Presidio Analyzer
The Presidio analyzer is a Python based service for detecting PII entities in text.
During analysis, it runs a set of different PII Recognizers, each one in charge of detecting one or more PII entities using different mechanisms.
Presidio analyzer comes with a set of predefined recognizers, but can easily be extended with other types of custom recognizers. Predefined and custom recognizers leverage regex, Named Entity Recognition and other types of logic to detect PII in unstructured text.
Installation
Note
Consider installing the Presidio python packages on a virtual environment like venv or conda.

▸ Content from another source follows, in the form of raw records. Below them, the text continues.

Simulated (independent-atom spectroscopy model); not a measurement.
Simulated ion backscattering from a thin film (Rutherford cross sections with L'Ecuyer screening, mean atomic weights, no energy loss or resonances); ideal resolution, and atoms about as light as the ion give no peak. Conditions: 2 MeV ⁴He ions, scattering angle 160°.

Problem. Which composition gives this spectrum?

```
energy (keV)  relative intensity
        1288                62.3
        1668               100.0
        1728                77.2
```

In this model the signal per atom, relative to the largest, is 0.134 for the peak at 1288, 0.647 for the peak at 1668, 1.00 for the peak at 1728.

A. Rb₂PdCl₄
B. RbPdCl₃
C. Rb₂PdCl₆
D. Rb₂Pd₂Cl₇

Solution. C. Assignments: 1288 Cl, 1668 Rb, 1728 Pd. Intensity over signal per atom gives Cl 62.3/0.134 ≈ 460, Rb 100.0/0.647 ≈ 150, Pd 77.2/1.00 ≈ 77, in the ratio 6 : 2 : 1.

To get started with Presidio-analyzer,
download the package and the en_core_web_lg
spaCy model:
pip install presidio-analyzer
python -m spacy download en_core_web_lg
Note
This requires Docker to be installed. Download Docker.
# Download image from Dockerhub
docker pull mcr.microsoft.com/presidio-analyzer
# Run the container with the default port
docker run -d -p 5002:3000 mcr.microsoft.com/presidio-analyzer:latest
First, clone the Presidio repo. See here for instructions.
Then, build the presidio-analyzer container:
cd presidio-analyzer
docker build . -t presidio/presidio-analyzer
Getting started
Once the Presidio-analyzer package is installed, run this simple analysis script:
from presidio_analyzer import AnalyzerEngine
# Set up the engine, loads the NLP module (spaCy model by default) and other PII recognizers
analyzer = AnalyzerEngine()
# Call analyzer to get results
results = analyzer.analyze(text="My phone number is 212-555-5555",
entities=["PHONE_NUMBER"],
language='en')
print(results)
You can run presidio analyzer as an http server using either python runtime or using a docker container.
Using docker container
cd presidio-analyzer
docker run -p 5002:3000 presidio-analyzer
Using python runtime
Note
This requires the Presidio Github repository to be cloned.
cd presidio-analyzer
python app.py
curl -d '{"text":"John Smith drivers license is AC432223", "language":"en"}' -H "Content-Type: application/json" -X POST http://localhost:3000/analyze
Creating PII recognizers
Presidio analyzer can be easily extended to support additional PII entities. See this tutorial on adding new PII recognizers for more information.
Multi-language support
Presidio can be used to detect PII entities in multiple languages. Refer to the multi-language support for more information.
Outputting the analyzer decision process
Presidio analyzer has a built in mechanism for tracing each decision made. This can be useful when attempting to understand a specific PII detection. For more info, see the decision process documentation.
Supported entities
For a list of the current supported entities: Supported entities.
API reference
Follow the API Spec for the Analyzer REST API reference details and Analyzer Python API for Python API reference
Samples
Samples illustrating the usage of the Presidio Analyzer can be found in the Python samples.